Ever since July 4th 2016, the day Kevin Durant announced his intent to sign with the Golden State Warriors in free agency, he has faced criticism to a level not previously seen in his career. He was derided for this decision, with pejoratives such as weak, soft, cupcake(particularly by the people of Oklahoma City)to name a few. His competitive spirit, and manhood in some instances ,was questioned.
While his departure from the Thunder caused me to raise an eyebrow, as I did not expect him to leave, it did not upset me. I can see both sides of the discussion on the move at the time. As someone who grew up watching the NBA in the late 80′ and 90’s, I remember how the league was during that era, particularly the stars, more oft than not, wanted to beat each other rather than join forces. Rivalries and epic matchups, which were a staple of that time period, are a lot less likely if all the top tier talent is concentrated in only a few locales. Approaching this from that standpoint, my take was more disappointment, rather than anger. Many superstars of yesteryear and today are synonymous with a particular franchise and KD was amongst those ,due to the amount of time and team as well as individual success achieved in OKC .

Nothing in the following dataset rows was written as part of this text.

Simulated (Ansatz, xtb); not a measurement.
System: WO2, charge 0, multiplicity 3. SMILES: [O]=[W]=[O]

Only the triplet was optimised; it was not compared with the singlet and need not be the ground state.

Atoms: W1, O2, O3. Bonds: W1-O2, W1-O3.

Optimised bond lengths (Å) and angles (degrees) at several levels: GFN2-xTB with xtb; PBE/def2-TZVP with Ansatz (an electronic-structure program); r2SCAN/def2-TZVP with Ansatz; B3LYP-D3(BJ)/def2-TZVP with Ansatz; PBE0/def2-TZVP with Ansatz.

The fact cannot be omitted that Thunder team was up 3-1 on the Warriors and looked good doing it before playing three of the dumbest basketball games I have ever seen which led to them losing the series and costing the Thunder another trip to the NBA Finals(this, along with the Warriors losing the finals are the two of the prime factors that got KD to Golden State). I, like many others, thought we were on the verge of a captivating rivalry in the Western Conference, but unfortunately we were denied that and it can be those rivalries that pushes players to new heights in their game. As a fan of the game of basketball, I felt cheated because we did not get to see that.
However, as I have shifted my perspective on sports to one that identifies more with what is in the best interest of the athlete while also seeing it for the business that it is, I can understand why Durant took the course that he did. If winning is the ultimate goal of players and teams, then does Durant not owe it to himself to position himself in the best position, or what he perceives as the best position, to achieve that end?
The term ring chasing is typically applied to guys who were once top tier players but are usually at the tail end of their careers and bounce from contending team to contending team, typically in a vastly reduced role, looking to win that championship that eluded them. It’s usually applied in a disparaging manner. Some fans and even some in the sports media have apply this label to KD, he simply doesn’t fit into this category. For starters, he is under 30 and still in his prime, which likely means his best basketball may still be in front of him rather than in his rear view mirror. Further illustrating this, Durant simultaneously seamlessly integrated himself into the Warriors’ system while also emerging as their best player. This was on full display in the NBA Finals, where KD averaged 35.2ppg, 8.2 rebounds and 5.2 assists (while shooting 55.6% from the field, 47.4% from three point range and 92.7% from the foul line) en route to winning Finals MVP in Golden State’s 4-1 series win over Cleveland. It was crystal clear this wasn’t a player who was well past his prime just latching on to a contender to sit on the bench 98% of of the time. This seemingly flies in the face of the stance that he “gravy trained” this title or as people such as Reggie Miller termed it “traded legacy for cheap jewelry”. I grew up watching the era that Miller played in and it’s quite easy to identify with why he would say that, however he wasn’t dead weight that was carried to a championship. Durant was one of primary factors for Golden State winning the title. To put it succinctly, the Warriors do not with the 2017 without Kevin Durant.
A final note on this concept of “ring chasing” – all teams do it. Allegedly, these clubs are in it to win it and if they are serious about winning, these teams are on a constant quest to improve their rosters in order to move up the standings or maintain their position atop the mountain. Failure to do this will ,sooner rather later, cause them to quickly be overtaken and it can take several years ( and several coaches, GMs and rosters) to get their lots improved. Despite this concept being accepted sports fact, for some reason, the Warriors organisation caught a lot of flack for their signing of KD. True, the club did win 73 games but there are no trophies for regular season wins and they failed in their ultimate goal of winning an NBA title, despite being up 3-1 in the championship series versus the Cleveland Cavaliers. The Draymond Green suspension notwithstanding, the Warriors did not get it done and felt they needed to improve their team. They took advantage of the spike in the salary cap and made a few moves to free up the space that would allow them to bring KD in. I have no issue with them doing such as every other NBA had a similar opportunity and either chose not to or due to other moves, good or bad, were not in position to attempt to bring Kevin Durant in or even a player close to his ilk. Fans, if you want to be upset, don’t be upset with the Warriors, be upset with your respective favorite team for not correctly positioning themselves to make certain power moves. These fans may also be unhappy because they know Golden State is a team their favorite club will have to deal with for several years.
The 2017 NBA title is not an asterisk championship; it was earned and it is ridiculous to attempt to discredit the achievement. Kevin Durant was a free agent and, like a certain former headband wearing superstar, had every right to do what he did, whether we like it or not.